Or maybe you noticed the half-naked woman lying on the sidewalk in chains.

Not that you needed us to confirm it, but this afternoon's protest at Main and Akard was the just the latest local show from People for the Ethical Treatment of Animals, this time to gather momentum against Ringling Bros. and Barnum & Bailey Circus. In a demonstration last year against seal hunting, PETA littered a downtown street corner with bloody stuffed animals, but today's protest marked a return to the organization's signature naked-women-for-animals move.

Playing the part of the beaten elephant today was actress Meggan Anderson, lying with her back to the street with a chain over one leg, her right arm crossed across her bare chest and simulated red gashes stuck to her back. Presumably staying in character, she declined to chat about, you know, how it's going down there on the sidewalk, but PETA campaign director Amanda Fortino was more interested in chatting about today's protest, the campaign's last stop along the Ringling Bros. tour route.

Update at 4:31 p.m.: Almost as if they'd been prepared for just such an outcome, PETA's Michael Lyubinsky sends word this afternoon that Anderson was cuffed and hauled away by "approximately 30 officers." DPD Senior Corporal Kevin Janse confirms for us that, yes, she's been taken to jail and charged with disorderly conduct "for trying to incite a crowd" -- a class C misdemeanor -- "because of what she was dressed in." Could've been the chains, the bacon-like simulated wounds on her back or maybe, you know, the bare skin from the waist up.
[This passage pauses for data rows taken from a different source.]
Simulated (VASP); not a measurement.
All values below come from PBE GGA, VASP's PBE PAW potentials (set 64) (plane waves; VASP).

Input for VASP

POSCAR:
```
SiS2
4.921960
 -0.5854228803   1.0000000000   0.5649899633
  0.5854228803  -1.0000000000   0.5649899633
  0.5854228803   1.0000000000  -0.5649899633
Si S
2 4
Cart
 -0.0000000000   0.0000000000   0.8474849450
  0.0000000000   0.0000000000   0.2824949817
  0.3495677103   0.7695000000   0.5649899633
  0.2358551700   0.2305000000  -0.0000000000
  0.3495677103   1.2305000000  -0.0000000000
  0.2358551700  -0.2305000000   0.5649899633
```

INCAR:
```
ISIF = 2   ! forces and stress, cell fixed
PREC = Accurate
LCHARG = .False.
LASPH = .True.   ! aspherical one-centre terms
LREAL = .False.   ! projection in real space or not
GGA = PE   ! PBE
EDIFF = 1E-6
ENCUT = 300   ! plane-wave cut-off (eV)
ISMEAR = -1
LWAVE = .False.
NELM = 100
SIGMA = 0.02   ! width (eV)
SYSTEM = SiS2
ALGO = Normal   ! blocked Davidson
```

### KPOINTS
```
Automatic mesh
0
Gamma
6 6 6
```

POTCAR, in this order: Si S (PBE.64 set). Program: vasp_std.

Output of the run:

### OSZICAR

Janse says there were more like eight officers there, and made the arrest "on a routine patrol" when they "saw a crowd starting to gather." We're waiting to see if any more salient animal-rights details are contained in the police report, which hasn't been filed yet, and will update with any news. But there is a video after the jump.





As Daniel pointed out Monday, PETA's beef is with the conditions in Ringling Brothers' elephant training programs, and their opposition extends all the way to clowns from the circus reading to kids at the Fort Worth Public Library.

While a whistleblower from the circus armed PETA with behind-the-scenes video of Ringling Bros. elephants-in-training a while ago, Fortino says the group has new photos from baby elephant training programs that show elephants being "gouged with bull hooks, electrocuted with hot shots, tied down by all four limbs and wrestled to the ground by grown men."

Some of those photos were on the signs held by Dallas PETA supporters today, she said. A guy with a TV strapped to his chest was there too, to complete the multimedia onslaught.

Denise Decasper, one of the local sign-toting friends of PETA, said she'd been encouraged by the reception they were getting downtown -- no shocked tourists, no angry meat-eaters. So far, anyway. "Everybody's just looking at the posters," she said. "Well, the woman first. Then the posters."